2025, a recap

December came and went without this post taking shape. It passed quickly, in that familiar end-of-year blur.

I opened a blank page more than once, stared at the blinking cursor, typed a line or two, and closed it again. I put off writing this year’s recap post for longer than usual — not because of resistance or procrastination, but more out of a sense that I didn’t yet know what shape it needed to take. There’s nothing dramatic in that.

Just like last year and the year before that, if I had to choose a couple of (key)words for 2025, it would be resilience and patience. Mostly patience.
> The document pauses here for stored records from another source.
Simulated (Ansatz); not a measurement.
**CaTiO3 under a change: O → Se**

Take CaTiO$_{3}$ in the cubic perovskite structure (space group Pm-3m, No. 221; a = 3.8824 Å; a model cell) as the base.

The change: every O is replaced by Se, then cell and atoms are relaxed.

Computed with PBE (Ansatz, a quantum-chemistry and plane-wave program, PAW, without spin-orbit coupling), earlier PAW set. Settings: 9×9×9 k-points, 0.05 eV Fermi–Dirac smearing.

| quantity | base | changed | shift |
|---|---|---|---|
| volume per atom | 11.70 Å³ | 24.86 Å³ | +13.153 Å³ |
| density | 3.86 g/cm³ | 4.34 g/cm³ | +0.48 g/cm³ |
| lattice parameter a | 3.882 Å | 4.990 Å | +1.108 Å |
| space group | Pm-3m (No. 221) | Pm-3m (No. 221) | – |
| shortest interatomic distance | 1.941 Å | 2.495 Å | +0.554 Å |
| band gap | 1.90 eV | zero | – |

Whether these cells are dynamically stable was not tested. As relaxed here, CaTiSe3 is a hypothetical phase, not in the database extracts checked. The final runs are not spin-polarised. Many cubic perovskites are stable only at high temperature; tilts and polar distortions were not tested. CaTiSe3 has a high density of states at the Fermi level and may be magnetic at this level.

I’ve noticed how much more comfortable I’ve become sitting with my feelings, and how differently I relate to patience, more generally. Not stating this in any grand or triumphant fashion, more in the quieter way of continuing to show up, keeping things moving, and doing what needed to be done.

What held

Some things held this year. Showing up when needed. Keeping things moving even on days when motivation was low. Routines I didn’t overthink.

A few folks stayed constant too, and I’m deeply grateful to them for that. Their presence and support mattered, and I learned a great deal from them. It never felt like something I had to earn or manage; it was just there.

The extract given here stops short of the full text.